It's mostly like doing it on paper, you have most of the same assumptions of the Random Access Machine

Do you have any skepticism that assumptions of RAM don't hold?

No, it's just a basic analysis. I need to provide a "logical justification" for my answer. Not sure if that means I have to write a paragraph or there's some kind of equation I need to use.

There's an equation.

Not necessarily expecting an answer to the question from anyone, but maybe something that can get me in the right direction

f(0) = O(1)

f(|n|) = 2*f(|n|-1) + O(1)

😬

so f(n) = O(2^n)

Is that the equation for this particular function?

yep

How would I go about getting that?

So start by looking at the function to understand what is the "base case". The base case is the input that doesn't cause a recursive call

ah, okay
and write the base case as one of those formulas?

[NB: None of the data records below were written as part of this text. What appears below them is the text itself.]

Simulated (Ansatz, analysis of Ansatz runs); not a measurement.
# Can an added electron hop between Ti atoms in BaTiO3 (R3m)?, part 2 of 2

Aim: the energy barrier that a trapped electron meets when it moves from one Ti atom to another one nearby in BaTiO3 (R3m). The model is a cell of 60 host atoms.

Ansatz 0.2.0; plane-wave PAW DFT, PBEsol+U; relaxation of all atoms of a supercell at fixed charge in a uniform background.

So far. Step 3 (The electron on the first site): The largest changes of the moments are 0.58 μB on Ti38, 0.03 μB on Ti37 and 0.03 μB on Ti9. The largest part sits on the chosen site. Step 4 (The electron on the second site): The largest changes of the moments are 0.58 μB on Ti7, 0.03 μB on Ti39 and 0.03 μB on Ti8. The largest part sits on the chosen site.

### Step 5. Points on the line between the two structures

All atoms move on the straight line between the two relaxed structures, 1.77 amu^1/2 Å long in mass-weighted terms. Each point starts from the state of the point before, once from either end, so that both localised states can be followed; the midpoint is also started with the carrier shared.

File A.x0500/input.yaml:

the only input that doesn't have a recursive call is n=0

yep

so how do I move up from there?

So after that you really have two cases, one when n is > 0 and one when , is < 0. If you look closely what you have in each case is that n decreases or increases towards 0 with steps of 1. I'm just here pointing out the two cases. For simplicity consider what happens in just the positive case first

so for the positive case you have that f(n) involves a check on n, which is constant time, a printline which is constant time, and then two calls to f(n-1)

so in this n positive case
f(n) = the constant stuff + 2\*f(n-1) = O(1) + 2\*f(n-1)

But don't the calls to f(n-1) create even more calls?

since it's recursive

Yep

Do I need some kind of formula to determine how many calls it will create?

so by using the same formula, f(n-1) = 2*f(n-2) + o(1)

plugging that in to what you had before:
f(n) = 2\*(2\*f(n-2) + O(1)) + O(1) = 2\*2\*f(n-2) + O(1)

ah, so it just simplifies to another logarithmic function?

yes

its exponential (the inverse of logarithm)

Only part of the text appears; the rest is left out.